Drop a Line, Get a Bite: Preparing for this year's fishing season
Wisconsin Department of Natural Resources, photos by Andrea Paulseth |
Opening day of the 2018 regular inland fishing season followed the coldest and snowiest April on record, meaning it’s a pretty good bet many anglers’ favorite fish species will be hungry and ready to bite, state fisheries officials say.
“May 5 is approaching fast, although if you live in the north you might still think we are in the middle of winter with all of the ice,” says Wisconsin Fisheries Director Justine Hasz. “For those of you in southern Wisconsin the waters have been open for a few weeks and are starting to warm up nicely.

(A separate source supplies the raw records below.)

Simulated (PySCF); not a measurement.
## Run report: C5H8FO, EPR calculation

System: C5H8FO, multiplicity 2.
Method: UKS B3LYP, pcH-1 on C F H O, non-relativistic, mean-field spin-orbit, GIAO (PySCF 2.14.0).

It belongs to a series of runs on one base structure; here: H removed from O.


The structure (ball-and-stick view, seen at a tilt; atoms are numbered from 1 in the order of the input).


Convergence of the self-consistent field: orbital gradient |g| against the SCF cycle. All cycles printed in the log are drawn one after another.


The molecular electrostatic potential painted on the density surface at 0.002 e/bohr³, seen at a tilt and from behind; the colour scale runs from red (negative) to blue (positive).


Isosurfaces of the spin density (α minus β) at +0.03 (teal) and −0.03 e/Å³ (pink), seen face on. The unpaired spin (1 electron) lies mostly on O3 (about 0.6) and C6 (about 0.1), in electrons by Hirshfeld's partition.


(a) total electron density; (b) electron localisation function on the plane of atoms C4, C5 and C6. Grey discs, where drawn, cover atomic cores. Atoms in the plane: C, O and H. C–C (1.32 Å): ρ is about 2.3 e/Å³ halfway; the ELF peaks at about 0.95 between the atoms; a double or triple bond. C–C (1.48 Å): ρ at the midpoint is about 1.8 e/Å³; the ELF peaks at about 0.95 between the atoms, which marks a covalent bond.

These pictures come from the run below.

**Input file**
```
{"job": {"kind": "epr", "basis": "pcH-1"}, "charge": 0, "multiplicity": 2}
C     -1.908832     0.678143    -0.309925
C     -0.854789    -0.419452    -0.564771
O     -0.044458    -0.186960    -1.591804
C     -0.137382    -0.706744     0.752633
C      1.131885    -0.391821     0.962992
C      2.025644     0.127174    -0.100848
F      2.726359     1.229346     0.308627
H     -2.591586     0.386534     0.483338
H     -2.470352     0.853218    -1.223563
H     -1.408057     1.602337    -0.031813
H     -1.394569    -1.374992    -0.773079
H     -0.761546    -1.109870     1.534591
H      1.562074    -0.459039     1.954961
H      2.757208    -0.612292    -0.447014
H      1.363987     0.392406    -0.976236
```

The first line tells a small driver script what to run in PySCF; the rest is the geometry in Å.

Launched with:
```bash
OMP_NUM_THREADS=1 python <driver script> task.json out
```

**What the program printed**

“No matter where you spend your opening day fishing, anglers should find the northern pike and walleye are hungry and if you prefer to set your tackle at panfish focus on shallow waters that warm early.”
The late winter weather means that as of late April, many lakes are still ice-covered in northern Wisconsin, but waters in the southern two-thirds of Wisconsin are open and northern rivers are open as well, Hasz says. Regardless of whether there is still ice in some parts of northern Wisconsin, the fishing season is open as of May 5, even if anglers need to use ice fishing gear where the ice is safe.
Walleye are anglers’ No. 1 target, according to surveys, and Wisconsin has hundreds of waters with naturally self-sustaining populations. In addition, more walleye fishing opportunities will be available this year as more than 1.275 million extended growth walleye stocked in 2013 and 2014 under the Wisconsin Walleye Initiative are now at catchable size.
The wintry conditions have delayed stocking of catchable trout in some of the 400 waters where stocking is planned. Heavy snow, road conditions, and road weight restrictions combined to push back delivery of fish last month in northern Wisconsin so crews are playing catch up and are still not able to reach some site.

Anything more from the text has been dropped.